Published: Friday, June 16, 2017

The following is from Alan Guebert, a freelance agricultural journalist from Illinois.

In a White House Rose Garden ceremony June 1, President Donald J. Trump announced he would pull the U.S. from the Paris treaty on global climate change. It was a matter of national sovereignty, explained Trump.

Or, as he colorfully noted, "I was elected to represent the citizens of Pittsburgh, not Paris."

True, but he was elected to represent Paris, Ill.; Paris, Ky.; Paris, Idaho; Paris, Ark.; Paris, Maine; Paris, Mich.; Paris, Iowa and Paris, Ind. What's more, if national polling holds true in these somewhat lesser cities of light, then two out of every three American Parisians see climate change as a global, national, community and personal threat.

Still, the president acted. How will U.S. and world agriculture react?

The always-sunny Secretary of Agriculture Sonny Perdue endorsed the president's move. "Floods, droughts and natural disasters are a fact of life for farmers, ranchers and foresters," ironically noted the secretary as if acknowledging the food-growing reality climate scientists say is ahead of us if we take the White House's fossil-fueled course.

But, hey, added Perdue, farmers and ranchers "have persevered in the past and they will adapt in the future—with the assistance of the scientists and experts at USDA."

There are two gaping holes in Perdue's hopeful net. First, not all farmers and ranchers "persevered" in previous climate calamities. In fact, many farm families and rural communities still carry the searing scars of the dirty, hungry Dust Bowl days of the 1930s and devastating floods in 1973 and 1993.

Mankind may not have been the root cause of these disasters, but it did add to them and our failure to not even plan for their possibility cost thousands their lives and many more thousands their livelihoods.

Today, another generation of farm and ranch leaders again must decide if Mother Nature is a partner or a hired hand. As the Trump White House sees it, it's the latter; she works for us. Moreover—as a matter of national interest—she's now on notice.

Wise farmers and ranchers everywhere know, however, it's the former. That's not liberalism or politics; it's experience and common sense.

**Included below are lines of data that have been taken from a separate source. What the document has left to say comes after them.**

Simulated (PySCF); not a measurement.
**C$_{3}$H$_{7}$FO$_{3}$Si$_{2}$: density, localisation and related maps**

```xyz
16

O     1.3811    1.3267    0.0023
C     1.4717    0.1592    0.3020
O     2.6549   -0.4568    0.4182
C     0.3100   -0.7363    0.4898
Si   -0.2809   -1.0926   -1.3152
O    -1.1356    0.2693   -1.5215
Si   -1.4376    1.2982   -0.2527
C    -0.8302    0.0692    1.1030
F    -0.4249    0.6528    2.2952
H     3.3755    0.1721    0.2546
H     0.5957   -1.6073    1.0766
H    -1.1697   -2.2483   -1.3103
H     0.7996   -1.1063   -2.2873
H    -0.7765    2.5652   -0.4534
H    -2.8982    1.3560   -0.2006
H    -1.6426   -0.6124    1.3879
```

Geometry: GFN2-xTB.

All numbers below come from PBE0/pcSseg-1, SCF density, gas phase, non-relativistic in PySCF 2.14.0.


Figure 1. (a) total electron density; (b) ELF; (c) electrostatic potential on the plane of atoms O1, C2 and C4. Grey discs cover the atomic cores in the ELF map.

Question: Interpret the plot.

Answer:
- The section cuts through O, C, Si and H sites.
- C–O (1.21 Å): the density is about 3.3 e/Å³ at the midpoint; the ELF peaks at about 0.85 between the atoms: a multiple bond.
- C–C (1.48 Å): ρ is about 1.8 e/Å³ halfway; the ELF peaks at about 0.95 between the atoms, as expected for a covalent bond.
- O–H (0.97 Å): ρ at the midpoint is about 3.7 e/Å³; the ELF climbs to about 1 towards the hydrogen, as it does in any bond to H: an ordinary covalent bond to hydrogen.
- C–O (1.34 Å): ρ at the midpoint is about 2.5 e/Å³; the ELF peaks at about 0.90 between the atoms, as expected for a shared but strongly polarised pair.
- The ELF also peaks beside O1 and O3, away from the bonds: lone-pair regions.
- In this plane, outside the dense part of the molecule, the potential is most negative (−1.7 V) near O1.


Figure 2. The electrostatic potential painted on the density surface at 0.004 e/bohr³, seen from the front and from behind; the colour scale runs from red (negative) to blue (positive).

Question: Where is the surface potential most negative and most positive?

Another blind spot in Perdue's endorsement of Trump's climate policy is quickly becoming something of a specialty of this administration: while the secretary claims American agriculture will be ready for any climate-altered future because of "the assistance of the scientists and experts at USDA," President Trump's 2018 federal budget proposal cuts USDA's Agricultural Research Service funding by roughly 32 percent. If adopted, that $360 million slice (out of its $1.1 billion budget) means USDA would have to close 17 of its 90 or so research centers.

Which centers would close? No one can say, but if the Boss believes climate change isn't a serious threat, few scientists serious about their careers at USDA will do climate change research.

Not researching climate change—just like jumping out of the Paris climate accord—does not mean it won't impact farmers and ranchers.

In its 2015 report titled "Heat in the Heartland: Climate Change and the Economic Risk in the Midwest," an all-star group of political, business and academic leaders warned that "Without action, climate change will lock in extreme temperature increases across the Midwest" where, they noted, 65 percent of all corn and soybeans are grown, one-third of U.S. manufacturing is located, and where one in five Americans live.

And it's going to happen in a hurry. "Over the next five to 25 years, without significant adaptation by farmers, some counties in Missouri, Illinois and Indiana will likely see average commodity crop losses up to 18 percent to 24 percent due to extreme heat each year," the report relates.

The point is as simple as it is apparent. Climate change is happening and will continue to happen.

Ignoring it—by withdrawing from political and scientific efforts to mitigate and maybe manage it—goes against what farmers and ranchers instinctively do best everyday: solve problems, not make 'em worse.